Sister Grambo further added, "Best jobs for a gifted adult? Teacher and parent. You will never have the same experience two days in a row. No two children are alike, and the situations they can get themselves into are endlessly creative, leading to daily, even hourly, creative problem solving."

"Eureka!" I thought. "That's why I homeschool!

I will only add that for me it's even better. First, I parent, and the kids change a little every day. Second, I teach, and the lessons change every day. Third, I parent and teach simultaneously, which requires constant juggling. Fourth, I parent and teach brilliant, creative children, which creates this synergistic feedback loop: I design trick grammar questions; they retaliate by trying to catch me making mistakes; I try to outmaneuver them; they try to outsmart me. It's a constant cold war, an escalating arms race.

It's wonderful. With these children, I am frequently frustrated, but I am never bored.

Oh, right. I believe homeschooling benefits them, too.
When I decided to be a "stay at home mom" twelve years ago, I thought, "This is a real test of faith. I know I should do it, but I don't want to. Still, I also believe that if I live this principle, I will gain a testimony of it." Over the years, that has happened. My testimony has grown from "I'm doing this out of duty," to "Nobody else can do what I do," to "It's really not that bad," to "My child just did WHAT? That's...stunning!" to "This is kind of fun, at least most of the time," to "I love it! I just need an occasional break." Part of that is because I do better with older kids. Part of it is that I am starting to reap the dividend of my investment.

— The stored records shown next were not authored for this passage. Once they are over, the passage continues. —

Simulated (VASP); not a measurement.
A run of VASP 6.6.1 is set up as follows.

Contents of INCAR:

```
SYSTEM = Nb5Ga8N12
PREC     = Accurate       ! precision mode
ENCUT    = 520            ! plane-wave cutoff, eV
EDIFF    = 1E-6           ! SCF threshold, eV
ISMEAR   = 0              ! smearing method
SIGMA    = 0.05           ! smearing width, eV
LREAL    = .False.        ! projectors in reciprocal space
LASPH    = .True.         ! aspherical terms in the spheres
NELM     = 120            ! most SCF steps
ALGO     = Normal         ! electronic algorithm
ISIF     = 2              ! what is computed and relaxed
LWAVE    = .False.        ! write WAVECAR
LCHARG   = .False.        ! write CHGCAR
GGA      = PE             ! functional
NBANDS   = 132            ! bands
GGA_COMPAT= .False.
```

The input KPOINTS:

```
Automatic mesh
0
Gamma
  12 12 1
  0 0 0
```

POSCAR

Through it all, even when I wasn't thrilled about my job, I was very grateful that Jon was providing for our family so I could do it. You see why I picked him above all others to be my partner in this challenging enterprise?

A dozen years from now, I will have survived the adolescence of the older two. Sam will be in high school, and Jeff should be in 8th grade. By the time I'm an empty nester, I may even look back on these years with fond nostalgia.

For now, let's look at what I said five years ago.

Saturday, May 17, 2008

A Mother's Magnum Opus

[I wrote this on Mother's Day, but then got absorbed in an anthology of best parenting quotes from the last year. Eventually I decided to split them into two separate entries.]

A few months ago, I was at Enrichment playing a getting-to-know-you game. We had to take turns answering questions like, “What was your most embarrassing moment?” or “What was your worst date?” I was asked, “What accomplishment are you most proud of?” and without thinking, I said, “Eric.” I quickly amended, “I'm really proud of Danny, too; I just meant I have put an awful lot of work into helping Eric with his special needs, and teaching him skills, and I am very proud of how much progress he has made.” Everyone there agreed that I had done a good job with both my boys.
A few hours later, I realized that several years ago, I would have thought “National Merit” and said “academic achievements.”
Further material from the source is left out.